When Emily isn’t holding her, Blakely gets around in a wheelchair, limiting where and how she can play.

“We don’t have really any inclusive parks available,” Campbell said. “And the parks we do have available, there’s maybe like one handicap swing or one area for a kid with disabilities to hang out in and it’s not always available, so it makes things really hard.”

When Campbell heard that Funtopia—Elizabethtown’s popular wooden fortress she herself grew up playing on—was being completely redone to accommodate kids with disabilities, she said she was “beyond ecstatic.”

“Something like that means the world to people like Blakey,” she said.

City of Elizabethtown spokeswoman Amy Inman said the original playground was no longer up to code and needed a makeover.

“We promised that what we would replace it with would be magnificent, and I think we held up our end of the bargain as far as that’s concerned,” Inman said during a tour of the renovated playground.

It’s the same layout as the original Funtopia built around 20 years ago. Even the wooden planks with names of hundreds of families and classrooms that helped build the park will still be on display. However, Inman says the new and improved Funtopia is 95% ADA accessible, making it one of the largest all-inclusive playgrounds in the entire state.

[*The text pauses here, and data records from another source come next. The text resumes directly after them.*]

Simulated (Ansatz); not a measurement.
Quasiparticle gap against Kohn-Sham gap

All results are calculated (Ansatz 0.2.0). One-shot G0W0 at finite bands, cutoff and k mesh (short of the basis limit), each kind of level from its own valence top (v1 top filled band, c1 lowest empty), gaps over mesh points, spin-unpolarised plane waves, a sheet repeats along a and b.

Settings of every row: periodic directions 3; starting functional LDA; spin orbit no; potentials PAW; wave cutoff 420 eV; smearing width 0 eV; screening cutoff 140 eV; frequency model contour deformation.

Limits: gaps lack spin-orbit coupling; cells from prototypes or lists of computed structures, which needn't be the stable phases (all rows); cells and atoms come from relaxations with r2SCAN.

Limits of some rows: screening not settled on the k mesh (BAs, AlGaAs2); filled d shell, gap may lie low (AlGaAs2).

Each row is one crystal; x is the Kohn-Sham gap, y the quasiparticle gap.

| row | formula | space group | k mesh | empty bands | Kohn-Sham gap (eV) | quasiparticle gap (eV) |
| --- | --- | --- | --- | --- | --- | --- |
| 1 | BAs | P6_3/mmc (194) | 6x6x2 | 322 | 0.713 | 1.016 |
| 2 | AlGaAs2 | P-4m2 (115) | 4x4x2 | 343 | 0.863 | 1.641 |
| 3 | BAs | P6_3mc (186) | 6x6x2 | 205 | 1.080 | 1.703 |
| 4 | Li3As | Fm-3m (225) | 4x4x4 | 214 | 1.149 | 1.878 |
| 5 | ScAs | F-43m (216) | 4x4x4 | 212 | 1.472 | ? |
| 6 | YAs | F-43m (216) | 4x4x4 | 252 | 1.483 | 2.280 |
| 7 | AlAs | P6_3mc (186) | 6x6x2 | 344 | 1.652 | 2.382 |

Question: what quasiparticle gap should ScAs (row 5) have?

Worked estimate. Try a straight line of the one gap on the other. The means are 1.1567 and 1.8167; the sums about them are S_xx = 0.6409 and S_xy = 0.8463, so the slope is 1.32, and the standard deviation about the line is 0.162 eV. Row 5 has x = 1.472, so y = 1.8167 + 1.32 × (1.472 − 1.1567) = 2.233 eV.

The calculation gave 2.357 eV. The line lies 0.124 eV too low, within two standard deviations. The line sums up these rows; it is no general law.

The renovated Funtopia also will incorporate visual elements with braille and sign language into the park and boast tools to help children with sensory processing disorders.

“If your child comes here and they get overstimulated, if they go to the top of the slide and ‘oh it’s too high’ or you just need a second area, there’s sensory centers across the playground so the kids can take a second and go through that and regroup and calm down,” Inman said.

Campbell says it won’t only benefit kids like her daughter.

“Kiddos without disabilities can go to be exposed to kids with disabilities,” she said.

The city of Elizabethtown hopes to re-open the playground in mid-April.

Inman said the city also designed the park with military families in mind, explaining that a lot of disabled veterans from Fort Knox retire in the area. There’s room for disabled parents to play with their kids and even take them up to the slides, too.